John Slough of the University of Washington in Seattle believes the answer lies in a few grams of hydrogen in the form of a plasma surrounding the spacecraft. NASA's Institute for Advanced Concepts (NIAC) has awarded Slough's team $75,000 to explore the idea's feasibility. Basically, a high voltage device on the spacecraft's surface would tear the hydrogen into its constituent protons and electrons. The resulting plasma would then be ejected into space, creating a protective cloud around the spacecraft. A wire mesh outside the spacecraft would enclose the plasma cloud. Electricity supplied to the mesh would keep an electrical current running in the plasma cloud, confining it near the spacecraft.


According to Slough the plasma's magnetic field would deflect harmful cosmic rays, as effectively as several inches of aluminium shielding.

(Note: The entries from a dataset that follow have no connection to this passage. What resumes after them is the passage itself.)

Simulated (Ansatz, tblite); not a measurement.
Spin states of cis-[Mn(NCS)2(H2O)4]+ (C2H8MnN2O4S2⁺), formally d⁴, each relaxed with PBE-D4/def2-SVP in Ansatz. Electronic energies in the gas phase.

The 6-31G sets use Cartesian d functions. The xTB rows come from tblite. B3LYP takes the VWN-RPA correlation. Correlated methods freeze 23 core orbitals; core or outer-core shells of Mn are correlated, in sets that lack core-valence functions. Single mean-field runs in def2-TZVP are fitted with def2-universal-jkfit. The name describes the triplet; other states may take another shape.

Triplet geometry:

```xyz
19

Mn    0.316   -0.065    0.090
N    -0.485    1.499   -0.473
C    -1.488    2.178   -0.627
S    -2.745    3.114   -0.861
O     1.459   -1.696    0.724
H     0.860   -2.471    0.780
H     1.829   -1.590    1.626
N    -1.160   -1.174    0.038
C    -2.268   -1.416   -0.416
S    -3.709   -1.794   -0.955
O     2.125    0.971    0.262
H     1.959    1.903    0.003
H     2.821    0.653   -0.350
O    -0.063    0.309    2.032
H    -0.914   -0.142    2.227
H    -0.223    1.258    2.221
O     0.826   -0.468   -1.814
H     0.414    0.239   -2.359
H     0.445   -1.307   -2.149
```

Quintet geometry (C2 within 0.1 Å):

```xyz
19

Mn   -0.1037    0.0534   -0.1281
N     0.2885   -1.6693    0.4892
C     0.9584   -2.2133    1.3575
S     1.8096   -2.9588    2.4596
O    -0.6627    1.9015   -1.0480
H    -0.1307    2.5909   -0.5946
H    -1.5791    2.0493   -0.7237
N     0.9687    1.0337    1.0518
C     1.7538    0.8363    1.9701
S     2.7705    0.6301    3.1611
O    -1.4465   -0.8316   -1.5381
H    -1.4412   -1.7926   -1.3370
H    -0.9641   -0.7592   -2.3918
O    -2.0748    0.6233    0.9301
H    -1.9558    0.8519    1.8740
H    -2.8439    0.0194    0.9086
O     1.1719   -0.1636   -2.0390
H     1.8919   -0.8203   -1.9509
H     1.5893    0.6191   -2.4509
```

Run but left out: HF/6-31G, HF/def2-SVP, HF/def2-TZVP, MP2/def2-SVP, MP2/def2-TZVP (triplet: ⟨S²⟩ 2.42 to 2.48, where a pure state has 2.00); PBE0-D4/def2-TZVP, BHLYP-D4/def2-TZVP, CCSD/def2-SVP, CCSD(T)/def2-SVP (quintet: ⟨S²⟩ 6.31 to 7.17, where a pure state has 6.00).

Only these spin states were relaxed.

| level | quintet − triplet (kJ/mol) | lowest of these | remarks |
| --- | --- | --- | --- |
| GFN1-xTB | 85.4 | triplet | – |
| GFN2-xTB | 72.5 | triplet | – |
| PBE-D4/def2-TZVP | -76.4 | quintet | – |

Researchers are currently trying to determine  the optimum size of the plasma bubble.  Slough believes the cloud should be about 100 metres across. At that size, the mesh would have to be stowed for launch and deployed once the craft reached in space. The wire mesh would made of superconducting material that could operate at  high temperatures, since it would be exposed to naked sunlight.


Future spacecraft may be powered by advanced engines that use plasma as a propellant. In that case, the discarded plasma could be recycled. According to Slough, "You're protected by your own exhaust."